When I moved to Santa Barbara five months ago from Louisville, KY, I was understandably disoriented: the oppressively perfect weather, the highways, the glut of postwar housing developments, the drought.
How — and why — did Southern California come to exist? What are the important markers in its history? In search of answers, I did what I always do when I move to a new place: I found the nearest bookstore. After perusing a number of titles, these three books ended up providing me with a well-rounded lay of the land:
1) “Cadillac Desert: The American West and its Disappearing Water” by Mark Reisner
When you live in the American South, Midwest, or Northeast, the drought is merely something you read about. Then suddenly you’re in Southern California, and it’s unavoidable. Lawns are brown. Cities are required to reduce their water usage. Farmers are panicking. Elected officials are cajoling El Nino to soak the Golden State. “Cadillac Desert” explains how Los Angeles sprouted from the desert by diverting water from the Owens River. The chief player in orchestrating this was the wildly-ambitious William Mulholland, who was appointed chief engineer of the LA Bureau of Water Works in 1911. But did Mulholland legally bargain for this water, or outright steal it? You’ll have to read to find out.

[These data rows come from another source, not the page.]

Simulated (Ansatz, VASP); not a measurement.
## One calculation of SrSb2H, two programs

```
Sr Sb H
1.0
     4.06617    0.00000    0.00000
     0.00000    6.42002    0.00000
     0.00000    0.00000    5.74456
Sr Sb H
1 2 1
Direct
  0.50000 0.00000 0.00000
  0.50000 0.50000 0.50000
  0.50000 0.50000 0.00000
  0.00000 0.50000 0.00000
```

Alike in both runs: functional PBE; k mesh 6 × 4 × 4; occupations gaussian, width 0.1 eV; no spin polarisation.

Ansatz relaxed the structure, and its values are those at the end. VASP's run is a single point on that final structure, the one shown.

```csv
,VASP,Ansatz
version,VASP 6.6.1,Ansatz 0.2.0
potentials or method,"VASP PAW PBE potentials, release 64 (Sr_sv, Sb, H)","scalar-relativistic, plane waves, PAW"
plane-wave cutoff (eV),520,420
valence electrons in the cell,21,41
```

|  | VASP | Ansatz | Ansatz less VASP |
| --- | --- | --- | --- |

2) “Golden Dreams: California in an Age of Abundance, 1950-1963” by Kevin Starr
To read California history is to read the vast work of Kevin Starr. He’s written nearly a dozen books that dredge up the history of this state. “Golden Dreams,” with its focus on the postwar era, is arguably the most vital in terms of Southern California. During the 1950s, roughly $50 billion of defense spending was funneled into California — and especially into Los Angeles and San Diego Counties. With money came an influx of workers streaming into the area. Between 1947 and 1959, California’s population jumped from 9.8-million to 15.3-million, with much of that growth happening in those southern counties. This explains so much about Southern California’s aesthetics, architecture and city planning.
3) “Sidewalking: Coming to Terms with Los Angeles” by David L. Ulin
There is no place like Los Angeles. The city is especially discombobulating for those moving from metropolises like New York, Chicago, or Boston where there are public transportation systems, and the downtowns serve as a fulcrum for urban life. In “Sidewalking,” David Ulin tells his story of moving from Manhattan to LA; swapping a subway for an automobile; switching from a city that has built up to one that has built out. Ultimately, Ulin concludes that he cannot simply apply the rules of New York to Los Angeles. They are different organisms — each beautiful, confounding, and evolving in their own ways.